From f5257ca9ed821e9fb3dd9edc3487da4d06ba47a3 Mon Sep 17 00:00:00 2001
From: Paul B Mahol <onemda@gmail.com>
Date: Wed, 25 Oct 2023 09:58:24 +0200
Subject: [PATCH 1/4] avcodec/mlpenc: replace naive rematrix with brute-force
 search

Signed-off-by: Paul B Mahol <onemda@gmail.com>
---
 libavcodec/mlpenc.c | 183 +++++++++++++++++++++++++++++++-------------
 1 file changed, 129 insertions(+), 54 deletions(-)

diff --git a/libavcodec/mlpenc.c b/libavcodec/mlpenc.c
index 6b801605db..27ef5f2c82 100644
--- a/libavcodec/mlpenc.c
+++ b/libavcodec/mlpenc.c
@@ -136,7 +136,8 @@ typedef struct MLPEncodeContext {
     int             min_restart_interval;   ///< Min interval of access units in between two major frames.
     int             cur_restart_interval;
     int             lpc_coeff_precision;
-    int             rematrix_precision;
+    int             rematrix_search_step;
+    int             rematrix_search_limit;
     int             lpc_type;
     int             lpc_passes;
     int             prediction_order;
@@ -1399,79 +1400,150 @@ static void determine_filters(MLPEncodeContext *ctx, MLPSubstream *s)

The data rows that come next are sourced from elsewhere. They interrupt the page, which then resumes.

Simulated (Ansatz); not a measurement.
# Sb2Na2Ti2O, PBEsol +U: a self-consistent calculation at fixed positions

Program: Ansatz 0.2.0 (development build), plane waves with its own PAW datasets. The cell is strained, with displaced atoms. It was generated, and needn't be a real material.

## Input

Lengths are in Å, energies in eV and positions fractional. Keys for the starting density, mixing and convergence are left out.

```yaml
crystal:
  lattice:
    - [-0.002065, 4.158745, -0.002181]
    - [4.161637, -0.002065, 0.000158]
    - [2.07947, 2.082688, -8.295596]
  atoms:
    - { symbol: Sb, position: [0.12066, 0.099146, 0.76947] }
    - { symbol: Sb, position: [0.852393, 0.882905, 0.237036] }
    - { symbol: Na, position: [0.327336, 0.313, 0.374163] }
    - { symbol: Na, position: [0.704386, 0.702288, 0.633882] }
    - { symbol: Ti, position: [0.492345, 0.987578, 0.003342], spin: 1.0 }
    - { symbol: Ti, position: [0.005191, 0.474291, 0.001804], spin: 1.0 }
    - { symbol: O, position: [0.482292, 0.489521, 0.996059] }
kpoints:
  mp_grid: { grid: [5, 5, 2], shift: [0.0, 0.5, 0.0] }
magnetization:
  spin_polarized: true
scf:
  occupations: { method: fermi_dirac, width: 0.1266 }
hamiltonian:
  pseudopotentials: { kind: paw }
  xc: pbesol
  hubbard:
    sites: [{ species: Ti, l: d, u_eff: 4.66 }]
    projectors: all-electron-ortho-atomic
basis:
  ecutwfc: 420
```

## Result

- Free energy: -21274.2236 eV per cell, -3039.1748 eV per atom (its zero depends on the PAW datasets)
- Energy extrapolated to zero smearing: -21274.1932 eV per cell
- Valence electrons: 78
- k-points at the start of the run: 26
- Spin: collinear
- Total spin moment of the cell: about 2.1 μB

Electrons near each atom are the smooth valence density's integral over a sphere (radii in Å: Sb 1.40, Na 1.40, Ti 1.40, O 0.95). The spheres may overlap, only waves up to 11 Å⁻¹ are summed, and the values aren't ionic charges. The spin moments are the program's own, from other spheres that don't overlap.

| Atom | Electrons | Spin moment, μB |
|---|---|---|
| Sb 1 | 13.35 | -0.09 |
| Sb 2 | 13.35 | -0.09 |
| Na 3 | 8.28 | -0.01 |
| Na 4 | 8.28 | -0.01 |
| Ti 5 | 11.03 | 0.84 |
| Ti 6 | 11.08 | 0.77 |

         set_filter(ctx, s, ch, 0);
 }
 
+static int invert2x2(const int32_t *s, int32_t *d)
+{
+    int64_t det;
+
+    d[0] = +s[3];
+    d[1] = -s[1];
+    d[2] = -s[2];
+    d[3] = +s[0];
+
+    det = (int64_t)s[0] * d[0] + (int64_t)s[1] * d[2];
+    if (det == 0LL)
+        return -1;
+
+    d[0] = (d[0] * (1LL << 28)) / det;
+    d[1] = (d[1] * (1LL << 28)) / det;
+    d[2] = (d[2] * (1LL << 28)) / det;
+    d[3] = (d[3] * (1LL << 28)) / det;
+
+    return 0;
+}
+
 static int estimate_coeff(MLPEncodeContext *ctx, MLPSubstream *s,
-                          MatrixParams *mp,
-                          int ch0, int ch1)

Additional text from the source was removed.